AI bot rips off human eyes, easily cracks web CAPTCHA codes. Ouch

Computer software that mimics how the human visual cortex works can solve text-based CAPTCHA challenges, the image recognition tasks often used by websites to differentiate human visitors from spam bots.

A paper describing the code was published on Thursday in the journal Science. A team from Vicarious – a California startup interested in developing artificial general intelligence for robots – developed the system, and called it a recursive cortical network (RCN). It can, we're told, convert CAPTCHAs that are randomized letters of text into a correct input with a decent level of accuracy.

CAPTCHA stands for Completely Automated Public Turing test to tell Computers and Humans Apart, and dates back 20 years to 1997. Distorted images of letters and numbers are confusing for machines to grok, but easy for humans to read. A website visitor typically has to type in the characters shown in a randomly generated CAPTCHA to prove they are a person before they can be allowed to sign up for an account or send a message, and so on.

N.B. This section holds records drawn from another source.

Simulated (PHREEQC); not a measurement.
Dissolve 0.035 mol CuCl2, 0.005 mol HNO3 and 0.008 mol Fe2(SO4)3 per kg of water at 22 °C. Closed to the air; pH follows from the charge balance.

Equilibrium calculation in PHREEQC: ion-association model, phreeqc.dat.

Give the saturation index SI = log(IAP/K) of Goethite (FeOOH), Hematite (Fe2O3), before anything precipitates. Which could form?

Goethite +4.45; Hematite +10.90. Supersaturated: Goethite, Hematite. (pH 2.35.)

A CAPTCHA implementation is considered broken if it can be automatically and successfully solved at a rate above one per cent, ie: one in one hundred can be solved by software. The RCN can recognize text-based codes from Google’s reCAPTCHA, BotDetect's CAPTCHA generator, and Yahoo and PayPal's robot challenges with more than 50 per cent accuracy.

The software's model takes inspiration from assumptions based on how neurologists think the visual cortex works in mammalian brains, we're told.

Dileep George, a researcher and cofounder of Vicarious, told The Register there is evidence the visual cortex is a hierarchical system. There is one set of neurons in the system detecting object edges, and another for inspecting the surface and texture. Both work together to build up the brain's internal understanding of individual objects so they can be recognized.

The RCN works in similar manner. There are subnetworks made up of nodes that collect “child features” that identify the edges of characters; these are basic representations of particular letters. On top of that is another layer of nodes grouped together to identify “parent features,” where the information from the “child features” is used to build a higher representation and the overall shape of each letter.

Another subnetwork is used to recognize the different styles of fonts used in the CAPTCHA challenges. The system is trained on all 26 letters of the modern English alphabet in various typefaces.

As more examples of characters are given to the RCN to learn, it builds up a "dictionary" of different styles of As, Bs, Cs, and so on. When faced with previously unseen CAPTCHA letters, it uses its memory bank of knowledge to trace the features common to each letter in the alphabet, identify the characters, and solve the challenge automatically.

A good dictionary is versatile and includes variations, such as rotations and upper and lower case letters.

Shock, horror! It's not deep learning

Unlike the bulk of today's AI research, the RCN is a probabilistic generative model, and not a trendy deep-learning neural network.

A rival convolutional neural network (CNN) trained by Google on 2.3 million CAPTCHA images achieved an accuracy rate of 89.9 per cent with reCAPTCHA – much higher than Vicarious’ results for reCAPTCHA at 66.6 per cent, BotDetect at 64.4 per cent, Yahoo at 57.4 per cent and PayPal at 57.1 per cent.

Neural networks in image-recognition systems, such as the aforementioned CNN, are essentially expert pattern matchers. Feed them enough training data and they’ll be able to recognize the same structures they’ve seen before. However, if the image is slightly off, for example if the CAPTCHA challenges have more or fewer letters than the ones in the training data, or the spacing between the characters is changed, the accuracy drops significantly.

For example, just 15 per cent more spacing reduced the CNN's accuracy to 38.4 per cent, and 25 per cent more spacing whittled it down even further to just seven per cent.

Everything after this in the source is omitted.